Hash tables

Binary search is a huge improvement over linear search. It still requires about log₂(n) trials, though. Is it possible to improve upon that?

Suppose that I have a list of names of personnel, and each employee has an employee number that has six digits. I store the employee names in a list, where they are a tuple of the employee number and their name. For example, the list could look like:

employees = [
    ( 142351, "Apricot, A." ),
    ( 211111, "Cherry, C." ),
    ( 232112, "Banana, B." ),
    ( 341123, "Fig, F." ),
    ( 400012, "Apple, A." ),
    ( 513210, "Mango, M." ),
    ( 778899, "Pomegranate, P." ), 
    ( 963210, "Pear, P." ) ]

Since the list is sorted on employee number, if I want to search for employees by number, I can use binary search. For these eight employees, it may take up to 4 checks with binary search to find out if a particular number is on the list. If this list would contain 1000 employees, it would take about 10 checks.

Exercise to be done on your preferred code editor: Implement a binary search for the employee list above to search for employees by their number.

Can this be done faster? Can you imagine a way to store the employees in a list in such a way that you can check for the existence of their number with a method that is O(1)?

A possible solution would be to store the names of the employees in a list, whereby the index for their name in the list is their employee number. So to find out if employee with number 513210 exists, I just check if employee[513210] contains an empty string (in which case no employee exists with this number), or a name. Thus, checking for existence of an employee takes just one attempt.

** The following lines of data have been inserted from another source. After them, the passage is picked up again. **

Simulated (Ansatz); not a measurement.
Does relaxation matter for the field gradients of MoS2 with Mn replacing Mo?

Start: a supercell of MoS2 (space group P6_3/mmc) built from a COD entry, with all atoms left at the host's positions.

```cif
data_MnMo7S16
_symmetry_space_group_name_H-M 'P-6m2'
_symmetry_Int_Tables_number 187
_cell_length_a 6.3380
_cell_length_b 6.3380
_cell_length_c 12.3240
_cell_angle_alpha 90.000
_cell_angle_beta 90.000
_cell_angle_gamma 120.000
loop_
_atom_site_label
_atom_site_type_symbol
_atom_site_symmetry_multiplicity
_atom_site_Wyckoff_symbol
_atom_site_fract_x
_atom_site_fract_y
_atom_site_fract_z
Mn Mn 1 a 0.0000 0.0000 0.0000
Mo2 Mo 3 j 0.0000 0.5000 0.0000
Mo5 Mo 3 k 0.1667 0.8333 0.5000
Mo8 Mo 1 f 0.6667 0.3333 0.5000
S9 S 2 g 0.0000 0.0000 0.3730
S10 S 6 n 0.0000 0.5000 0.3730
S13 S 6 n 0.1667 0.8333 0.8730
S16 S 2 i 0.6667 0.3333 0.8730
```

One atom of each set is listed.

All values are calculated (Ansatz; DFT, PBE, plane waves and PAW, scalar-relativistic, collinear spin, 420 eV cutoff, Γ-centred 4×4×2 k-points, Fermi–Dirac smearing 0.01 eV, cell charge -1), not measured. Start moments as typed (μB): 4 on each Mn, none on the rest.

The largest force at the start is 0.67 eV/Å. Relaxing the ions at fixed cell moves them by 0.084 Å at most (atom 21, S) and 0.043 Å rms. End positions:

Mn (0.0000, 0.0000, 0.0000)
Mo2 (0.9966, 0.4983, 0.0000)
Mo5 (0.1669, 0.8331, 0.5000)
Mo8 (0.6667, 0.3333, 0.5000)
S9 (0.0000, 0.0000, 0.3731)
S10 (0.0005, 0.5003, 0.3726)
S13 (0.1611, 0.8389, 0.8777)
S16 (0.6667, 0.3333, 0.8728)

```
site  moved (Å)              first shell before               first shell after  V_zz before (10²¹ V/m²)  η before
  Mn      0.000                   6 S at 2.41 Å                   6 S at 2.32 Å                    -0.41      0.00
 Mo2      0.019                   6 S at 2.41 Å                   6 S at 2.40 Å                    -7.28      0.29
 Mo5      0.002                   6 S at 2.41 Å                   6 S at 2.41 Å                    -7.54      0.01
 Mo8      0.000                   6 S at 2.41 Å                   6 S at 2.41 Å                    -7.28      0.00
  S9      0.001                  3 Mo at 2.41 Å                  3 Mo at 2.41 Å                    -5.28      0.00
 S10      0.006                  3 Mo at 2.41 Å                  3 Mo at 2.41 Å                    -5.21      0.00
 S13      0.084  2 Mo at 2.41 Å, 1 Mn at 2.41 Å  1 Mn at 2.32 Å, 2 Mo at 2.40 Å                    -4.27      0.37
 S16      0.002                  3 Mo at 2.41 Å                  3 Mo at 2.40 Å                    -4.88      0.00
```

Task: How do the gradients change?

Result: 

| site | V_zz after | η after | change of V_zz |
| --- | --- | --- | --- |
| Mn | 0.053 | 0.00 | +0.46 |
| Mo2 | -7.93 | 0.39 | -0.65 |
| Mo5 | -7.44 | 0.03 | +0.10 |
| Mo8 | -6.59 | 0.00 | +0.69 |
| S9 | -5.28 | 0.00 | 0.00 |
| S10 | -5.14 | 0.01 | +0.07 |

Naturally, this solution is not realistic in most cases. For six-digit employee numbers, it needs a list with one million elements. While that might still be doable for modern computers, with bigger numbers they might get problems. Moreover, this approach will not work if the list is not sorted by number, but, for instance, by name. A name cannot be used (directly) as index for a list.

Hopefully at this point you have been thinking “Wouldn’t I use a dictionary in that case?” And the answer is, “Of course, you would use a dictionary.” A dictionary, however, is no more than a list which is ordered in a very smart way, so that you can use any type of data as index. A dictionary is implemented as a so-called “hash table”.